Chubb Chairman and CEO Evan Greenberg insists that just 60 mid-level managers have departed since the insurer’s now-completed $30 billion merger with ACE Ltd. was first announced a little over a year ago. In citing that figure, the outspoken executive countered speculation about an M&A-related executive brain drain.
“It is too much time and gossip,” Greenberg said during Chubb’s July 27 Q2 earnings call with analysts. “Since the acquisition was announced on the legacy Chubb side, in over a year, we lost at mid-level ranks [just] 60 people.”
Of that number, Greenberg said that the post-merger Chubb lost between 30-35 people that it did not want to lose.
“Now that grinds on me, Greenberg said. “However, that is out of 31,000 people around the world. That is not a very big number. Word of exodus of people … I don’t even relate to that. The stability is tremendous and the depth of talent here is great.”
Greenberg noted that if an executive departs, “there is someone else eager to take that opportunity and move along.”
The number of departing executives may be small compared to total number of employees, but the combined ACE/Chubb has led to some cherry-picking by rivals.

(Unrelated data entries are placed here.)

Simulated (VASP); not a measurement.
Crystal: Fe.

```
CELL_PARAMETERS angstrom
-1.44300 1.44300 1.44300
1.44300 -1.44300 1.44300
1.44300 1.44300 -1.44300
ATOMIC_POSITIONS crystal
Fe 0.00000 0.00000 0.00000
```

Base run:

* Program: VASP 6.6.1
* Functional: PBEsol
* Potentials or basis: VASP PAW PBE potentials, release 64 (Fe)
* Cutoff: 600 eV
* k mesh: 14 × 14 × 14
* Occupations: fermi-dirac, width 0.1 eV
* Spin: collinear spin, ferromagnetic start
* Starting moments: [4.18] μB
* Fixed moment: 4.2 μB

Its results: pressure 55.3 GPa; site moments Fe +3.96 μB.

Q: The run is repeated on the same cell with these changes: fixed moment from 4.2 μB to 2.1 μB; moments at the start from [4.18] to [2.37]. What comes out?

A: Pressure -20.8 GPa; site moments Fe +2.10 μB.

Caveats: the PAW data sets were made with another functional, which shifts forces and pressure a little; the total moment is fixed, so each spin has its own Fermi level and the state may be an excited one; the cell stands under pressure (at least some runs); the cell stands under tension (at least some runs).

Among the notable departures: Dino E. Robusto. Robusto had spent nearly 30 years at The Chubb Corp., most recently as executive vice president of Chubb and president of Commercial and Specialty Lines. With the merger in play, he was slated to become co-president of the new Chubb’s North America Insurance division as well as an executive vicve president. In November, CNA Financial Corp. announced his appointment as its new chairman and CEO.
CNA went on to grab a number of Chubb veterans for various leadership positions.
To be sure, Chubb has done its own share of hiring from rivals. Recently, it hired three former AIG executives tasked with leading an expanded U.S. trade credit team.